Spurning mayor, council advances new approach to homeless encampments

seattle homeless rain

A homeless woman in Seattle prepares for the rain.

On Tuesday, the Seattle City Council advanced a proposal to drastically change how the city conducts homeless encampment cleanups, based largely on policies supported by the ACLU, Columbia Legal Services and other advocacy organizations.

While the council’s 7-1 vote only sends the proposed legislation to the Human Services and Public Health committee, it was something of a thumb in the eye to Mayor Ed Murray, who has said the ordinance would let people camp outside wherever and whenever they want.

That all the councilmembers — save absentee Debora Juarez and no-vote Tim Burgess — are in favor of advancing the proposal is the most concrete example of the budding disconnect between the council and mayor’s preferred response to homelessness.

It’s September now, which means the weather’s turning cold and the Seattle City Council has just returned from an extended recess. Under normal circumstances, those two events — the political and the meteorological — would have little relation.

But as Seattle continues to live under a State of Emergency, declared last November because of the rising tide of homelessness in Seattle, they’ve become intimately connected. Every day the light fades earlier and the rainfall increases, the urgency to overhaul Seattle’s homeless approach grows.

On several occasions Tuesday, councilmembers referenced the changing seasons — fall and the “impending winter,” as Councilmember Lorena Gonzalez put it, are very much a force in City Hall. It is a more harrowing deadline than those self-imposed by elected officials, and has perhaps lent to the tension between all parties considering the city’s response.

On the streets, winter is no less forgotten. “I’m trying to get the f**k off the street,” says Michael Lazemby, sitting in his tent near Fifth and Yesler.

He’s on a mattress, part of a large tent interior decorated thoughtfully enough to look like a true bedroom. His friend, Antonio Detore, sits just outside the tent. Detore’s hoping to move into one of SHARE’s indoor shelters, which just reopened after a long period of closure.

For others, like K.L. down near the Union Gospel Mission, even the threat of rain isn’t enough to make him go into a shelter. He just laughs when asked why it’s so bad. When asked if he’s done a winter outside before, he says, “This isn’t my first rodeo.”

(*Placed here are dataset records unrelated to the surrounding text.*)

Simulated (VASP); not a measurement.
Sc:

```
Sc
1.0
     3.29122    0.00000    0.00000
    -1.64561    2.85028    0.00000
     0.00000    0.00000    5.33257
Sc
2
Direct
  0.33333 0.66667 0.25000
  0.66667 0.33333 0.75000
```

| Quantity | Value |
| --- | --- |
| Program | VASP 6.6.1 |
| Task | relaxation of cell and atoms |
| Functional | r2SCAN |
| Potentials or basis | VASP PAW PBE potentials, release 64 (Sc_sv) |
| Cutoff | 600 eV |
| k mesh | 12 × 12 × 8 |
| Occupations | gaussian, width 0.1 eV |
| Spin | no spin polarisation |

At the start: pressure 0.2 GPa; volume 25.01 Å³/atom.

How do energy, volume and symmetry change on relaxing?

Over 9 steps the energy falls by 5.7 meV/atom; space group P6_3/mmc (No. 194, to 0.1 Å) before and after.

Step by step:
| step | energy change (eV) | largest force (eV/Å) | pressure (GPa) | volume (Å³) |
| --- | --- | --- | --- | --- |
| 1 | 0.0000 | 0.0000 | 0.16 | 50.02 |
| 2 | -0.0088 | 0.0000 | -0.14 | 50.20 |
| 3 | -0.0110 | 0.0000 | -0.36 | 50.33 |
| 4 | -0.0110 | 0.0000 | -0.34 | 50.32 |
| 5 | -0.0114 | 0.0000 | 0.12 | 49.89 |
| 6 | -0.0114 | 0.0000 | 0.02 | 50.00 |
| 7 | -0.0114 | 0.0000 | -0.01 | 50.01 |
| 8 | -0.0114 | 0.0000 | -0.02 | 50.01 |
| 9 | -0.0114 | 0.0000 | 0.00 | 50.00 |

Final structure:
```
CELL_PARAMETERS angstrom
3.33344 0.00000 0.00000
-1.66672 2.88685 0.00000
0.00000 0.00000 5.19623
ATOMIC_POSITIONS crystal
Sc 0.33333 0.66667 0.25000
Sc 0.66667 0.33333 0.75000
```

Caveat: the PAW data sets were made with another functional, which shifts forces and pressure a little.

As demand expands inversely to the temperature, the shelters are preparing. John Walling, a guest services administrator with Union Gospel Mission, told Crosscut earlier this year that they try to put out extra cots on cold nights. But Greg Jensen with Downtown Emergency Services Center said there isn’t a whole lot they can do.

“We’re already running at capacity,” he said. Day services, like showers and laundry, see more traffic as people seek refuge. Sleeping quarters are about the same.

The controversy around homeless encampment cleanups or “sweeps” largely concerns questions about where and when people should be allowed to live outside. As the rainy season begins, it’s more important for the city, the police, the homeless and the service providers to establish those definitions.

Reform advocates have been arguing for years that the city’s process for sweeping up encampments is broken — that it puts undue stress on the homeless without solving anything.

Murray for the most part has remained committed to encampment cleanups, arguing that they’re for the good of both the community and the people living outdoors.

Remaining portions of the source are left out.